Monday, March 30, 2009

Still Like That Old-Time Rock 'n Roll...

That title has nothing to do with this post.  I'm just listening to Bob Seger in the foyer of the law school and wow, do I love this song.  In fact, I'm putting it on repeat.  Play it again, Bob...

So, it's been a while since I've posted.  I'm not sure why, but I think my good wife shed some light on it the other day (as she often does).  She thinks I only post when something catches my attention and occupies my thoughts, and usually that only happens if it annoys or frustrates me.  And you know, she's absolutely right.  I'm not a well-respected opinion leader.  I don't have any particular expertise (unless you count "Man v. Wild Aficionado" or "Wasting-Time-During-Class Specialist" as experts).  I don't have a big following of any kind (which just makes me appreciate my readers more, incidentally), probably because my opinions aren't extreme enough to garner that kind of attention.  So I really only have one motive to write my blog, if not to continue my fame or increase my wealth: pissing and moaning.  Hooray for the Internet!  Then again, isn't that why most people write columns and such?  When's the last time Maureen Dowd or Bill O'Reilly did a feel-good story anyway?  

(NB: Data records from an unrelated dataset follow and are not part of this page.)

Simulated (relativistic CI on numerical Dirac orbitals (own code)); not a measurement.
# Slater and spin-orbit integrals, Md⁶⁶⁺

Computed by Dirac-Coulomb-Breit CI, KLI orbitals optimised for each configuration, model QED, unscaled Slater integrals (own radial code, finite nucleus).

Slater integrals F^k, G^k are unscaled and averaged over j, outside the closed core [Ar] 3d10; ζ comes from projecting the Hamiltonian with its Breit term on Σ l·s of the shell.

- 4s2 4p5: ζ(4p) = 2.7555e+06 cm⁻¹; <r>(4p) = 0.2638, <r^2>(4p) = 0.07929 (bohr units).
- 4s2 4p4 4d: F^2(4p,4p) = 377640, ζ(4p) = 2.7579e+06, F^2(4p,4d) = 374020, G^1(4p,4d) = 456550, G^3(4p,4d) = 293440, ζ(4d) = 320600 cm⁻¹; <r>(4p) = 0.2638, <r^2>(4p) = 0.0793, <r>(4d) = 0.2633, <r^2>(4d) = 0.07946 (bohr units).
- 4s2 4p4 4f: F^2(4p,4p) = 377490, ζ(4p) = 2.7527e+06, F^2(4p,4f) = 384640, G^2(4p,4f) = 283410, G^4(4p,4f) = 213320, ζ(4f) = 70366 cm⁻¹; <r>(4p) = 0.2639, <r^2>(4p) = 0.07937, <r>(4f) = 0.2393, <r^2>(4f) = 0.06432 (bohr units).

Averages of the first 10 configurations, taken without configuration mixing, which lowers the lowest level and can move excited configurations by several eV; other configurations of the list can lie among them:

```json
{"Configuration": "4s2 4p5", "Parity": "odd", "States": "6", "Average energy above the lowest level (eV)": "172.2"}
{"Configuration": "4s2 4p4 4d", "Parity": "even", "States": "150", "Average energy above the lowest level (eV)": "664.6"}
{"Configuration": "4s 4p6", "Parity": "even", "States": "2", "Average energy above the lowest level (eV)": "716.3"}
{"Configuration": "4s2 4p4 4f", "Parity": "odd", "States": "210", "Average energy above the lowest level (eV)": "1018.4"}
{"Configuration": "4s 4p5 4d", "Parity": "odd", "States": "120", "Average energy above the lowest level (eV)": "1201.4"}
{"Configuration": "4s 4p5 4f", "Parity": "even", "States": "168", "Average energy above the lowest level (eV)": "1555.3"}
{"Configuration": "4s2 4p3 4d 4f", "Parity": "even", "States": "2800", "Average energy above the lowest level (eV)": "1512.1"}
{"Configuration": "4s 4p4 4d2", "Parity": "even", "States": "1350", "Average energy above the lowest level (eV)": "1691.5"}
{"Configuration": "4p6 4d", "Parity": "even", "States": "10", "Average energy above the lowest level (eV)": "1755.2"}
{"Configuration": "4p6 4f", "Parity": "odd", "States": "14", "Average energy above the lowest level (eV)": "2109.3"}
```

So does that mean that if I haven't posted in a while, that I must be something less than pissed off?  Actually, I think so.  The vicissitudes of daily life notwithstanding, I'm actually feeling pretty good, and the great thing is that it's not a fleeting thing.  There was a time that a genuinely "good" mood came around once in a blue moon for me.  Yet these days, despite mounting school pressures, a looming job search in a crappy economy, bitterly cold weather, and those little everyday annoyances that we all go through, somehow I'm staying above it all, and I'm happy.  Hitting a groove, you might say.  I suppose this may the time God in His infinite wisdom would see fit to throw me a curveball to keep me on my toes.  I guess I could go home and my apartment could be burned down or something.  But you know, those "what-ifs" will forever be just around the corner and usually beyond our control.  It's something I've learned to embrace and put in its proper context and I think that's a big reason I'm a lot happier these days.  A loving wife helps too, as you might guess.  All in all, this is just one of those times in life where the important things in life seem to be working for me at the same time, to the point that the usual crap just isn't getting to me like it might otherwise.  I know it won't last forever, but nothing does.  All you can do is enjoy it while it lasts.  

Then again, maybe it's just Bob Seger.  He always puts me in a good mood.